The Dark Horse’s unique selling point was, and to an extent still is, its affinity with American poetry, in which Cambridge was youthfully immersed. In his first, bullish editorial, he stated that his was not a magazine for ‘partly-achieved work among which the occasional fine poem glints like a diamond; nor is it intended only to be interesting to those who appear in its pages; nor will it feature backslapping and only partially sincere reviews’. He subscribed to a sect known as the New Formalists, an American-inspired movement which promoted a back-to-basics approach to metrical and rhymed verse. Indeed, as he relates, one of its high priests, Dana Gioia, agreed to become a ‘conduit’ for work from the US, with the proviso that The Dark Horse aspired to be ‘of more than local interest’. Intriguingly, Cambridge readily assented to this imperial edict, reasoning that ‘it helped lift the magazine clear of what is often a problem in any small country’s literature – parochialism of the worst kind (there is a best kind), nepotism, lack of self-criticism and self-evaluation. And, in its early loose alliance with New Formalism, it helped give the magazine an identity’.
It is one of the marks of Scottish culture and its promoters that, in desperation to avoid being smeared parochial or insular, they veer the other way, embracing and inviting and subsidizing the efforts of those from afar often at the expense of local artists. This is all very well and worthy, not to mention generous – especially in these cash-strapped times – but one can’t help but wonder if the same selflessness pertains elsewhere. Is there, for instance, in the US a magazine that is as welcoming to Scottish poets as The Dark Horse has been to their American counterparts? It is, needless to say, a question of which Cambridge is aware and which he perceives may have caused Scotland’s ferrety and peppery poetry ‘community’ problems.
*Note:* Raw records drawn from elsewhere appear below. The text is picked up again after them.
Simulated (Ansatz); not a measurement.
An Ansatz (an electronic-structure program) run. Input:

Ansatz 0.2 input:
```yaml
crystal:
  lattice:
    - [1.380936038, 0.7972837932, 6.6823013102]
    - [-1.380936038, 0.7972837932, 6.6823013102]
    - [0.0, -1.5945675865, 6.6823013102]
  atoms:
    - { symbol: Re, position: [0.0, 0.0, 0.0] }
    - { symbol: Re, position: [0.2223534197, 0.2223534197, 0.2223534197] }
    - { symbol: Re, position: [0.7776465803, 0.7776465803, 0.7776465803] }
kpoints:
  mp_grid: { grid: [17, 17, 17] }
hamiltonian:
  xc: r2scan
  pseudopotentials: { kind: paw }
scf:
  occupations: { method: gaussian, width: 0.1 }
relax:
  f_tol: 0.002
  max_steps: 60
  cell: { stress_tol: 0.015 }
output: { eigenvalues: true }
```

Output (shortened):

In saying so, this is not to denigrate the quality of the material published in The Dark Horse. From the beginning it published work of a generally high standard and added a teaspoonful of paprika to our literary broth. Apart from the fore-mentioned Gioia, a regular presence in its formative years, it championed contributors such as Kirkpatrick Dobie, William Neill, Douglas Dunn (‘at the time of writing, Scotland’s pre-eminent senior poet’), X.J. Kennedy (‘one of my favourite American poets’), Wendy Cope (‘greatly admired by a number of the New Formalist Americans’), the aforementioned Hobsbaum and Edwin Morgan, whose dismissive review of Ted Hughes’ Birthday Letters ‘was one of the few… of that book by an equally gifted contemporary’.
The obliteration of New York’s Twin Towers on 11 September, 2001, Cambridge acknowledges, changed The Dark Horse’s relationship with its transatlantic partner to a degree. In the aftermath of the tragedy there was ‘a great sense’ of the US closing its borders, which made him less inclined to venture west. While after 9/11 what he calls the ‘American element’ of the magazine continued, he believes that in retrospect the loosening of the connection was for the better: ‘the magazine had been in danger latterly of seeming only the vessel for a clique of favoured writers’. This coincided, he adds, with an ‘episode still sometimes referred to with amusement’ in Creative Scotland, the successor of the SAC. When he applied for a grant to what was known as the Grants to Magazine panel, The Dark Horse was awarded an ‘additional’ sum – on top of how much is not disclosed – of £1,360 a year, on the understanding that it should be ‘strictly ring-fenced’ for paying the contributors. ‘I refused the money,’ writes Cambridge. ‘For one thing, I hadn’t asked for it. For another, I wrote that “the funding body was simply assuming my willingness to be its unpaid administrator”. I suggested that “it supply extra funds for such administration or, ideally, administer such payments itself”.’
One admires his chutzpah and his cussedness. It is illustrative of the stress involved in producing a publication that is unlikely ever to reward its editor with anything other than the occasional, patronizing pat on the back, an honorary gong from a third-rate institution of learning and a footnote in the literary annals. As the years marched on Cambridge began to review his own performance. By 2009 and issue 23, for instance, he noted ‘a new lively note’ which was ‘perhaps influenced by recent positive developments in my private life’, though what these were remains unspecified. Marketing, he concedes, was never his strong point, and we are not told how many copies The Dark Horse sold or sells. Nor, indeed, does he reveal whether contributors are paid. What is apparent is the development of his skills as a designer. Typographically, The Dark Horse is a covetable object. By 2010, the same year Joy Hendry pulled down Chapman’s shutters, Cambridge believed his magazine had ‘entered its maturity’ and was ‘firmly established as one of the longer-running poetry journals’. As its editor, he insists on receiving two copies of any book under review, not so he can purloin one but so he can keep an eye on his reviewers. ‘Writers can be extraordinarily slapdash… in the accuracy of their quotations from source texts, so all quotations are checked against their originals.’ As for himself, Cambridge is confident that the deluge of submissions and review copies screaming ‘ego! ego!’ and ‘listen to me!’ has not impaired his own work as a poet. At the last, however, he offers an insight into the petty politicking of the poetry world. Not long after he started editing the magazine he took a call from a fellow editor who informed him that a collection of his poetry had been sent out for review. What the unnamed editor wanted to know was whether, quid pro quo, his own book would be reviewed in The Dark Horse, which of course it was not.